Tiling a Kitchen

How to tile your kitchen walls

You might rather choose to get a professional to do your tiling. We will go through all the steps of doing it yourself and then you will have an idea of what to expect from the contractor. Take all the measurements on the surface to be tiled and decide how tiles should be ended off. Explain exactly what you want to be done.

Preparation for tiling

Preparation before tiling is as important as the method of tiling. If the walls are dusty or flaky they must be brushed off thoroughly and a priming agent applied to seal the surface. There are different priming agents available depending on what you want to do. Ask your supplier what the best primer is for what you want to do. Explain which type of tile you want to use and the type of surface to be tiled.

If a wall is tiled already the tiles should be removed, but sometimes they are really there for life. In this case it would be better to tile over them - after you thoroughly degreased them. There is a special adhesive that you'll need in this case.

If you have a fixture that can be removed, rather remove it temporarily and tile under it and refit it afterwards, instead of tiling around the fixture. It will look much better that way. Protect the worktop surfaces by covering it with paper or plastic.

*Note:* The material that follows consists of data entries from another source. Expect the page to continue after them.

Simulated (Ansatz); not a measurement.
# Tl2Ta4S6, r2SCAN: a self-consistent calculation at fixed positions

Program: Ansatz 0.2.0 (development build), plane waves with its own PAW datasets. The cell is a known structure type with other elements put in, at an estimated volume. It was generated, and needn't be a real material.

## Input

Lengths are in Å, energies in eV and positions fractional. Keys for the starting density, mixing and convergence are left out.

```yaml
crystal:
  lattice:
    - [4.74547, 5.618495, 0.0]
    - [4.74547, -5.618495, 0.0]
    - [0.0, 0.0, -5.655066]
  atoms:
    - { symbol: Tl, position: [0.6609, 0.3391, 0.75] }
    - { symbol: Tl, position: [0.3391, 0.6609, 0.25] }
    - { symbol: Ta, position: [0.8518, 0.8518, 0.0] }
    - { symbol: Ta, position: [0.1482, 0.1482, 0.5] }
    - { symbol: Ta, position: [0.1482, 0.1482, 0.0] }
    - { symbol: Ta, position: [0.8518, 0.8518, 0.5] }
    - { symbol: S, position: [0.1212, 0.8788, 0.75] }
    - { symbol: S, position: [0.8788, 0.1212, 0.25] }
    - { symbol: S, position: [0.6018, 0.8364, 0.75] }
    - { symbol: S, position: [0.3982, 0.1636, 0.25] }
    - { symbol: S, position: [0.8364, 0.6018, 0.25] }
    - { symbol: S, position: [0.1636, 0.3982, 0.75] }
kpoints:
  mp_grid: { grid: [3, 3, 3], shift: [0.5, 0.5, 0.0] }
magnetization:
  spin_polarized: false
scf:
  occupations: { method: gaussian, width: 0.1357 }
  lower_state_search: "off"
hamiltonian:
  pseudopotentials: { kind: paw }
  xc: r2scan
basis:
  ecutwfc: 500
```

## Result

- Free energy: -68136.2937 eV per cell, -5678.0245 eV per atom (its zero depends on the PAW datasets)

Make sure you have enough tiles to cover the whole area, with 15% extra to cover for mistakes. Check if all the tiles are the exact same size. Also check for colour consistency between boxes. Have all your tools at hand before you start. You should have the following:

Determine the centre of the area to be tiled. Draw a level horizontal line with a pencil and then a vertical line perfectly in the middle. If the worktop is level, you can measure one or two tile heights - with their spaces included - from below and draw a horizontal line from corner to corner, one spacer width above the top of the tile and then work from there. A laser level will come in very handy here.

Check to see what the spacing will be between the last tile and the corner. If too big for grouting and too small for a cut tile, you could adjust the spacing between the tiles. If that won't work out nicely then offset the tiles so that those on the sides will end up with their centre point in the corners, instead of the edge of the tiles ending there.

How to tile your wall

The spreading trowel should ideally have 6mm notches for smaller tiles and bigger notches for the bigger ones. Spread the adhesive over a 4-tile area at a time, but keep the pencil lines visible until at least four tiles are in place and fit perfectly. Hold the trowel at a 45-degree angle while spreading the adhesive and leave just enough so that no adhesive gets squeezed out at the joints when the tile is pressed into place. You will need a board or any other support to keep the first tiles from sliding down. Keep tiles with damaged or defective parts aside. The good parts can be used where tiles have to be cut.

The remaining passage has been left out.